'Aquaman and the Lost Kingdom' Is a Wet Blanket

Directed by James Wan

Starring Jason Momoa, Yahya Abdul-Mateen II, Patrick Wilson, Nicole Kidman, Randall Park, Temuera Morrison, Pilou Asbæk, Vincent Regan, Amber Heard

Photo courtesy of Warner Bros Pictures

BY Courtney SmallPublished Jan 2, 2024

Aquaman and the Lost Kingdom introduces a recurring gag early on that involves Arthur Curry (a.k.a. Aquaman, played by Jason Momoa), King of Atlantis and now a doting father, getting hit with bodily fluid while changing his son's diaper. It's an amusing joke that inadvertently serves as a metaphor for the current relationship audiences have with comic book-inspired films in general: fans keep showing the genre unwavering love, only to be splashed in the face with waste in return.  

A decade and a half after Iron Man and The Dark Knight ushered in the lucrative golden age of superhero cinema, comic book movies have become a victim of their own success with an oversaturated market and studios reluctant to tinker with the time-honoured formula for success. Why change the secret sauce to a Big Mac when you can mass produce the same taste over every franchise? 

The problem with this logic is that people eventually tire of eating the same old burger every day, especially when other chains are taking their meals to new and exciting heights — and DC learned this lesson the hard way in 2023.

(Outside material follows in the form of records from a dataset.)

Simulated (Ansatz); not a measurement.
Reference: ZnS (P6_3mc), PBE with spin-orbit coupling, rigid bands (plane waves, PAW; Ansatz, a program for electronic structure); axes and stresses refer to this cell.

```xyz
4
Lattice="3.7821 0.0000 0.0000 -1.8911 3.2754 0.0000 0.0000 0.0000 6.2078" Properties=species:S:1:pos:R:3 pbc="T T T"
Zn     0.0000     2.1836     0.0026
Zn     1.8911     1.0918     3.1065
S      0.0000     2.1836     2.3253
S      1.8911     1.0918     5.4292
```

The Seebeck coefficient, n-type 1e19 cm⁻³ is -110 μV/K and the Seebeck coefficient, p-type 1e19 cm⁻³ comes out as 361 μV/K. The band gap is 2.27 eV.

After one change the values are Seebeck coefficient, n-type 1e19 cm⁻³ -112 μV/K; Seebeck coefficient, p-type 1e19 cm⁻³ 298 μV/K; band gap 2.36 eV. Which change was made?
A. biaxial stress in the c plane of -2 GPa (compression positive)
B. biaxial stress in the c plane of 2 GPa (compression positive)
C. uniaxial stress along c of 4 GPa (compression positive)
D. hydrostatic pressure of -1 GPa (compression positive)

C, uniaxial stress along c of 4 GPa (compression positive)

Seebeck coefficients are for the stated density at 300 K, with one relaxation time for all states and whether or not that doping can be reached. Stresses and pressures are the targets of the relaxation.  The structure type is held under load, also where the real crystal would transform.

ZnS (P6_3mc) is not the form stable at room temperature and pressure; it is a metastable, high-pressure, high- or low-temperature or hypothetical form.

These problems can best be summed up by this latest installment in the DCEU, a film so risk-averse, it's afraid to step out of its own shadow. While James Wan's 2018 film Aquaman was a confident and fun mix of comedy, action and Indiana Jones-esque adventure, his sequel is a lifeless work in desperate search of identity.

The crux of the film's plot involves Arthur attempting to balance daddy duties with his responsibilities as a ruler of a society stuck in its old ways, while his archrival, David Kane (a.k.a. Black Manta, played by Yahya Abdul-Mateen II), seeks revenge on Arthur for the death of his father. With the help of scientist Dr. Stephen Shin (Randall Park), David discovers orichalcum, an ancient Atlantean energy source powerful enough to fuel naval fleets, which is banned from use because it emits dangerous greenhouse gases. 

Making David even more dangerous, he comes into possession of a black trident that gives him great power and knowledge, and contains the essence of Kordax (Pilou Asbæk), brother of Atlan (Vincent Regan), the first king of Atlantis whose body is trapped in the lost kingdom of Necrus. To find David and stop him from resurrecting Kordax, Arthur breaks his villainous brother, Orm (a.k.a. Ocean Master, played by Patrick Wilson), out of prison with the hopes of utilizing his criminal contacts.

As the brothers bicker their way towards Necrus, the film relies heavily on their differences for moments of levity and to reinforce corny platitudes about the importance of family that would make Dominic Toretto's eyes roll. What makes the latter especially frustrating is the fact that Arthur's family is practically non-existent outside of Orm. Aside from Arthur getting advice from his dad (Temuera Morrison), Lost Kingdom relegates his mother Atlanna (Nicole Kidman) to just one underwhelming major action set piece and pushes his wife Mera (Amber Heard) to the margins of the film, barely seen to the point that audiences could mistake Arthur for a single dad.

Visually muddled, Lost Kingdom's Atlantis lacks definition and the sense of wonder expected from an advanced underwater city. And thanks to the convoluted plot and constant exposition in the film, the visuals only serve to remind viewers of the far better films that Lost Kingdom takes inspiration from: a shady nightclub owned by a crime boss (Return of the Jedi), a jungle with overgrown plants and bugs (Honey, I Shrunk the Kids), a hidden advanced kingdom reluctant to announce itself to the outside world (Black Panther). At one point, Arthur even refers to Orm as Loki and makes a joke about sending him back Asgard.

Outside of learning that even DCEU characters spend their free time watching Marvel movies, there's nothing entertaining for audiences to latch onto. Arthur and Orm provide some amusing moments together, but their conversations are as forced as the situations the bloated script places them in. Even the odd-couple dynamic between Mera and Arthur that made Aquaman fun and adventurous feels watered down this time around.

Similar to the way Arthur falls asleep due to boredom while sitting on the throne, the film fails to get the heart pumping in any meaningful way. Lost Kingdom is literally and figuratively swimming with the fishes.